An elevator pitch is basically a 15- to 30-second soundbite that explains to people who you are, what you do and what kind of position you’re seeking. The idea is that you can deliver your pitch to someone in the amount of time it will take an elevator to get you both where you’re going.
Even if you have hirable skills that you could talk about for days, no hiring manager has time for that. That’s why elevator pitches are so important. They seem easy enough to master. You just confidently and concisely summarize your skills and experience, right? What could be so difficult?
Elevator pitches are like noses — everyone’s got one, and some are longer than others. But what should you say? How will you stand out? How long should it be? Here are some advices to keep in mind.

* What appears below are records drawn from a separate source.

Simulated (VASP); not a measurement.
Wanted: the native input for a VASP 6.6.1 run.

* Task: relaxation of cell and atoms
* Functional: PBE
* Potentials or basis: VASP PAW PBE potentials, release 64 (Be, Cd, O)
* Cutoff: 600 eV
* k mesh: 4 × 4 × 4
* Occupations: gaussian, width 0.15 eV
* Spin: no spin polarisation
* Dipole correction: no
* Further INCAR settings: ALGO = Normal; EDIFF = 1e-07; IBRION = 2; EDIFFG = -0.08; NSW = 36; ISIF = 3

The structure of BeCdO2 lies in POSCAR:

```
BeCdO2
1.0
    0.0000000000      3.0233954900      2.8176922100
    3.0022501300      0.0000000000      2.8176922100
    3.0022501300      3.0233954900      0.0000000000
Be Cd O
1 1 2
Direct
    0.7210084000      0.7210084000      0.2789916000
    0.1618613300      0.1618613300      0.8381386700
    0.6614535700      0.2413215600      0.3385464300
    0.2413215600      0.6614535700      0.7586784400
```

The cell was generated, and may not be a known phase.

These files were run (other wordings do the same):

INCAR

Highlight why you’re valuable
Human capital is the biggest investment companies make, so they want to get it right every time. Hiring managers will think about the return on investment they’ll get from each candidate — that’s why getting right to your skills and experience will serve you well.
Give supporting examples
One of the best ways to demonstrate your experience is to include within your pitch specific, concrete examples of how you can apply your skills to improve the employer’s business. If your pitch is rooted in example and emphasizes what you as the candidate can offer the employer, you’re going to appear prepared, driven, and experienced. Research the company you’re interviewing for, and write down ideas for how to improve their business as it relates to the position you’d be working in.
Keep it short
Should your pitch be one sentence? One paragraph? A minute long? Less? Experts say 100 to 200 words is ideal, or four to five sentences. The key is to think about the amount of time you spend in an elevator, which is usually a 15- to 30-second time frame. Candidates should keep their speeches short and to the point and be able to expound upon any details that an employer wants to hear more about.
Add your personal spin
In the end, you just have to be yourself. If you aren’t, your counterfeit speech will stink like an old sock, so let your personality come through. Hard-working and personable are not contradictory traits. Ultimately, knowing how to craft and deliver an elevator speech will serve you well beyond interviews.